The three countries also agreed at a meeting in Canberra last week to undertake a survey to map the ocean floor and procure more deep-sea search vehicles and other equipment to scour it, minister Hishammuddin Hussein told reporters in Kuala Lumpur.

"I have briefed the Malaysia cabinet yesterday on the outcome of the meeting and it has been deliberated. I now have the mandate to announce that the details of the transition phase have been approved by the Malaysian government," he said.

The Boeing 777 with 239 passengers and crew disappeared on March 8 during a scheduled service between Kuala Lumpur and Beijing, and is believed to have gone down in the Indian Ocean, off western Australia. About two-thirds of the passengers were Chinese nationals.

Australia would have responsibility for procuring new search assets from commercial contractors, Hishammuddin said, while Malaysia and China would assign additional equipment and services for the search.

Hishammuddin said he would discuss the possibility of more U.S. technical help with U.S. Defense Secretary Chuck Hagel at a summit in Singapore later this month.

Hishammuddin said it was vital to carry out the undersea bathymetric survey to map the new search area so that the expensive and scarce deep-sea autonomous vehicles and towed sonar scanners could be deployed safely.

"It is important the bathymetric survey and deep water search needs to be seamless," said Hishammuddin, who is also Defense minister.

The three governments would hold weekly video conferences to coordinate the search, starting on Monday.

SEARCH SETBACK

Based on groundbreaking analysis of satellite "pings" sent from the aircraft before it presumably crashed, searchers believed they knew the approximate position of wreckage of the plane some 1,550 km (960 miles) northwest of Perth. The search was further narrowed on the basis of acoustic signals believed to have come from the aircraft's black box recorders before their batteries ran out.

A massive search operation involving satellites, aircraft, ships and sophisticated underwater equipment capable of scouring the ocean floor has failed to turn up any trace of the plane.

The United States said in early May that it would only contribute its sophisticated Bluefin-21 underwater drone for one more month, placing pressure on Australia, China and Malaysia to find funding for the next phase of the search.

Officials have said that it could take a year to search the 60,000 sq km (23,000 sq mile) area where the plane is believed to have crashed, and questions about how to proceed and how to split the bill are growing.

The search hit a fresh snag on Thursday after it was found the Bluefin-21 drone at the heart of the operation had been damaged, forcing what could be another lengthy delay.

The Australian agency coordinating the search effort, now in its third month, said communications equipment on the sophisticated drone was damaged on its first day back after almost two weeks away for maintenance and resupply.

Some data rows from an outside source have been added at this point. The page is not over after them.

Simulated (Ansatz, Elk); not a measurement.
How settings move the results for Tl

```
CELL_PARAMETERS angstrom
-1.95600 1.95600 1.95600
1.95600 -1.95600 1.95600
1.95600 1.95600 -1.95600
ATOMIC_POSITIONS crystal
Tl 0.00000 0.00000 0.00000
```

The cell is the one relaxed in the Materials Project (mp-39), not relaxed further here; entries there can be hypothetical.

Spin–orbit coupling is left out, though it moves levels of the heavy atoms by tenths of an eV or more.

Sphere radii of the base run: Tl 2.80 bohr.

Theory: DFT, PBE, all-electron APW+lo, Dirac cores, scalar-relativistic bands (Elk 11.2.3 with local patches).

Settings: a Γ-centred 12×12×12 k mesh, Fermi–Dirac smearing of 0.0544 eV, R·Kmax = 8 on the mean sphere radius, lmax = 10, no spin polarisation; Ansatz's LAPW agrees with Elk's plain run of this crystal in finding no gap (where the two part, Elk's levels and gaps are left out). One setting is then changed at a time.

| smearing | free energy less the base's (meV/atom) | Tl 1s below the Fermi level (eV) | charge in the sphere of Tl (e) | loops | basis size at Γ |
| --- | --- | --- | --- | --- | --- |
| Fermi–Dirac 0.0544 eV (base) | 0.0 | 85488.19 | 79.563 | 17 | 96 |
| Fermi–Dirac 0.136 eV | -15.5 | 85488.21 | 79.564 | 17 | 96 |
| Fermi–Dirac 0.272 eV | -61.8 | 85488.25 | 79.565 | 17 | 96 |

The issue was discovered on Wednesday, the Joint Agency Coordination Center (JACC) said, just two hours into the drone's first mission since returning to the search area in the Indian Ocean about 1,600 km (1,000 miles) northwest of the west Australian city of Perth.

"Examination of the communications problem has established that a hardware defect exists in the transponder mounted on the Ocean Shield and that a defect may also exist in the transponder mounted on the Bluefin-21," a JACC statement said, referring to the Australian naval vessel towing the drone.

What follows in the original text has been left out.